Aspose.Words for Java - RTF to HTML or PDF to HTML produces HTML with no content

Hi,

I am using aspose-words via Maven (see below for code snippet).

But the code produces boiler plate HTML without content.
I looked into the example code on GitHub.

What am I missing?

I don’t have a license. Is that there reason that my RTF/Word/PDF content is not converted to HTML?

How do I get a trial license?

If this works, I will buy a license.

    <dependency>
        <groupId>com.aspose</groupId>
        <artifactId>aspose-words</artifactId>
        <version>20.11</version>
        <type>pom</type>
    </dependency>
    <dependency>
        <groupId>com.aspose</groupId>
        <artifactId>aspose-words</artifactId>
        <version>20.11</version>
        <classifier>jdk17</classifier>
    </dependency>
    <dependency>
        <groupId>com.aspose</groupId>
        <artifactId>aspose-words</artifactId>
        <version>20.11</version>
        <classifier>javadoc</classifier>
    </dependency>

and calling it as:

public static void RtfToHtml() {
    InputStream in = new FileInputStream("C:\\MyRtfDoc.rtf");
    Document doc = new Document(in);
    RtfSaveOptions rtfSaveOptions = new RtfSaveOptions();
    rtfSaveOptions.setSaveImagesAsWmf(true);
    doc.save("MyRtfDoc.html", rtfSaveOptions);
}

@harshapr,

To convert RTF Word document to HTML file, please use the following code of Aspose.Words for Java API:

Document doc = new Document("C:\\temp\\MyRtfDoc.rtf");

HtmlSaveOptions htmlSaveOptions = new HtmlSaveOptions(SaveFormat.HTML);
htmlSaveOptions.setPrettyFormat(true);

doc.save("C:\\temp\\awjava-20.11.html", htmlSaveOptions); 

If you want to test ‘Aspose.Words for Java’ without the evaluation version limitations, then you can also request a 30-day Temporary License. Please refer to How to get a Temporary License?

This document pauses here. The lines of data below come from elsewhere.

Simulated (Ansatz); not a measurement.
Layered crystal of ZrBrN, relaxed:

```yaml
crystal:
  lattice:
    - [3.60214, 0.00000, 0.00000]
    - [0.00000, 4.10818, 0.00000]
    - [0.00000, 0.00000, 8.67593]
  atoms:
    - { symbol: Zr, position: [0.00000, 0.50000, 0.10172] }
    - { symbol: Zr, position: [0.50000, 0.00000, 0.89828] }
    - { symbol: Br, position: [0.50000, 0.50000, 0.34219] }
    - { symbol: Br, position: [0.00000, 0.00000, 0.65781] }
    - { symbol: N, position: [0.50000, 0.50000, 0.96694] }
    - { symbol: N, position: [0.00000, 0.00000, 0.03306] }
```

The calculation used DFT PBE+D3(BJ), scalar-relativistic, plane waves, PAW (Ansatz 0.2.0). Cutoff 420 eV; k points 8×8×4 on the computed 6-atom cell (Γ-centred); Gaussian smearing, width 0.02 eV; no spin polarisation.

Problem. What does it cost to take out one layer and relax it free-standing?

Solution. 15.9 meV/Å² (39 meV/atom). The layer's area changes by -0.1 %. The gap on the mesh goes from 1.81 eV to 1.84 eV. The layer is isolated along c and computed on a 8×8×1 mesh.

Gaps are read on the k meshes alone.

For more information, see: Evaluate Aspose.Words for Java

Hi,

I just tried the above code but not getting the expected output. can you help to figure out what htmlSaveOption configuration would output new line for any new tag. below image shows aspose vs expected output

@Waadhaf Unfortunately, currently, there is no way to get the output that looks like your expected output. We will consider improving a behavior of HtmlSaveOptions.PrettyFormat option. I have logged this issue as WORDSNET-23892. We will keep you informed regarding this improvement.

1 Like

@Waadhaf We have completed the analysis and concluded to close this as Won't Fix, because the two HTML fragments are not equivalent in the general case, because the HTML parser turns whitespace (line breaks and indentation) between inline elements into space characters:

<html>
    <p><span>ABC</span><span style='font-weight:bold'>DEF</span><span>GHI</span></p>
    <p>
        <span>ABC</span>
        <span style='font-weight:bold'>DEF</span>
        <span>GHI</span>
    </p>
</html>

Renders as follows:

hi @alexey.noskov the picture you attached is not loading.

but the image I attached are exact same html created using aspose. one is pretty printed using notepad++ plugin the other isn’t. not sure what you meant by them not being equivalent.

@Waadhaf The provided HTML is rendered as the following:

ABCDEFGHI
ABC DEF GHI

Note spaces between groups of letters.